I am trying to do a filter in dplyr where a column is like certain observations. I can use sqldf as
Test <- sqldf("select * from database
Where SOURCE LIKE '%ALPHA%'
OR SOURCE LIKE '%BETA%'
OR SOURCE LIKE '%GAMMA%'")
I tried to use the following which doesn't return any results:
database %>% dplyr::filter(SOURCE %like% c('%ALPHA%', '%BETA%', '%GAMMA%'))
Thanks
You can use grepl
with ALPHA|BETA|GAMMA
, which will match if any of the three patterns is contained in SOURCE column.
database %>% filter(grepl('ALPHA|BETA|GAMMA', SOURCE))
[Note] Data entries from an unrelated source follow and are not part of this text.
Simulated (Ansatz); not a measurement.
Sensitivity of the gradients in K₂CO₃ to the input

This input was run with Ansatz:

If you want it to be case insensitive, add ignore.case = T
in grepl
.
%like%
is from the data.table
package. You're probably also seeing this warning message:
Warning message:
In grepl(pattern, vector) :
argument 'pattern' has length > 1 and only the first element will be used
The %like%
operator is just a wrapper around the grepl
function, which does string matching using regular expressions. So %
aren't necessary, and in fact they represent literal percent signs.
You can only supply one pattern to match at a time, so either combine them using the regex 'ALPHA|BETA|GAMMA'
(as Psidom suggests) or break the tests into three statements:
database %>%
dplyr::filter(
SOURCE %like% 'ALPHA' |
SOURCE %like% 'BETA' |
SOURCE %like% 'GAMMA'
)